Keeping a nature journal or nature notebook is a very personal thing. Some people prefer a blank-paged notebook, while others prefer a lined composition book, and still others prefer to use prepared notebooking pages. Some people like to simply draw sketches with a label or two, while others enjoy journaling full pages alongside their drawings.
No matter what your nature notebooking style, the important thing is that at least some of your nature walks involve a nature journal. Why? Besides the obvious academic answers that nature journals incorporate art, writing, science, history and maybe even math, is an even bigger answer. A nature journal helps us really slow down and make those detailed discoveries about the world around us. Discoveries like:
- who lives in a habitat
- how a plant/animal/season changes
- how ecosystems interact
- what parts make up a plant or animal
- the list could go on and on
Nature journals also help us keep records. After some time keeping a journal, we can become familiar with which wildflowers bloom in May vs. August, or which animals should begin migrating in October, for instance.

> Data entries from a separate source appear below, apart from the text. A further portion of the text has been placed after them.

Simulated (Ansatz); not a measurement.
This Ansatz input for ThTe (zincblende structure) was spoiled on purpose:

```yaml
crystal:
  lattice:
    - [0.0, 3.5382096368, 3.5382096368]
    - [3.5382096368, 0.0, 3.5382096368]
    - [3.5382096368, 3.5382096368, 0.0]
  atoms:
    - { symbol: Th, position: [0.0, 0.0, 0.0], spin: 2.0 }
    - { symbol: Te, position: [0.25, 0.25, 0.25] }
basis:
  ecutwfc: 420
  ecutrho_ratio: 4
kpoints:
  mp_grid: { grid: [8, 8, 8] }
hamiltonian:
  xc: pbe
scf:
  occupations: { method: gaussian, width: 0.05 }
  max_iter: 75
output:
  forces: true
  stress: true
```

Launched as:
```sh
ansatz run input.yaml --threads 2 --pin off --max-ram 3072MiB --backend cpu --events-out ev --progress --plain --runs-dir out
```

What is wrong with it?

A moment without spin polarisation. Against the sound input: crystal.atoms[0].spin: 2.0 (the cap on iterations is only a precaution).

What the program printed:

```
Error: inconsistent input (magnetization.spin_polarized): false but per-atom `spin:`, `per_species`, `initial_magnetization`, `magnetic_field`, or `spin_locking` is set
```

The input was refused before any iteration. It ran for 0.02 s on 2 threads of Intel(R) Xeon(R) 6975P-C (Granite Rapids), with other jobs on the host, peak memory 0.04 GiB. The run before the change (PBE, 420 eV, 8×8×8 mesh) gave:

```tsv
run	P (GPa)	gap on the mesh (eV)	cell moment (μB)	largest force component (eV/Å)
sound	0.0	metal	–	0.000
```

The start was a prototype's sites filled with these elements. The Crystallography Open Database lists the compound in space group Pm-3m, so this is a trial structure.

There is no perfect “how-to” for keeping a nature journal. However, if you’re hoping to see a clearer picture in your mind of how you might begin, Clare Walker Leslie is the first example that comes to mind. I remember the day I first checked out Drawn to Nature by Ms. Leslie from the library. It was so inspiring to see how beautifully, yet how simply she keeps her journal!
I’ve had the pleasure of reviewing two of Clare Walker Leslie’s nature books, and I’d like to share them with you.
Drawn to Nature: Through the Journals of Clare Walker Leslie is for children and adults alike. Quite simply, you’re taken on a journey through several of the author’s nature journal pages over the years.
The pages are organized for you in categories such as the moon, sky, animals, plants, views through a window, and special places. Each page shows you how Ms. Leslie sketches what she sees and writes small notes to remind herself of important details like the date, weather and what might be happening.
You see how different days call for different materials. Some sketches are made with a pen, while others are made with colored pencils. Within this book, many of the sketches have been colored in with watercolors. Very beautiful indeed!
What I like most is that the drawings aren’t perfect. Don’t get me wrong, she’s quite an artist, but the book doesn’t make you feel like she’s accomplished something that you can’t do. It’s very easy to use her example and create your own similar sketches. Most importantly, this book is your example and inspiration, rather than a how-to.
Keeping a Nature Journal by Clare Walker Leslie and Charles Roth is directed more toward the adult, but I’ve used the examples on many occasions with my children.
This is more of a how-to book. Chapters teach you through written instruction and plenty of examples how to get started with a nature notebook and how to keep going through each season. There’s even an entire section dedicated to teaching children how to draw and journal in nature.
Hints are given on everything from possible notebooks you might choose as your journal to the variety of materials you might pack with which to draw or paint. Examples are provided for using each medium, as well as many varied styles of notebooking. For example, you’ll see very simple pencil sketches with a quick note about the subject as one example. Then also see detailed drawings that might include a page or more of writing to go along with the drawings. No matter what style fits your groove, this book teaches you how to do each.
Keeping a Nature Journal differs from Drawn to Nature in a couple of major ways.
- There is a lot more “practicality” to the examples in Keeping a Nature Journal. For instance, I mentioned above that several of the examples in Drawn to Nature included watercolors. In Keeping a Nature Journal, most of the drawings are much more simple and quick (what we really do most of the time in our journals.)
- You will leave Keeping a Nature Journal feeling instructed, whereas Drawn to Nature seems more for inspiration.
Both books are awesome in their own ways. Which one you choose will depend on whether you’re looking for inspiration or instruction.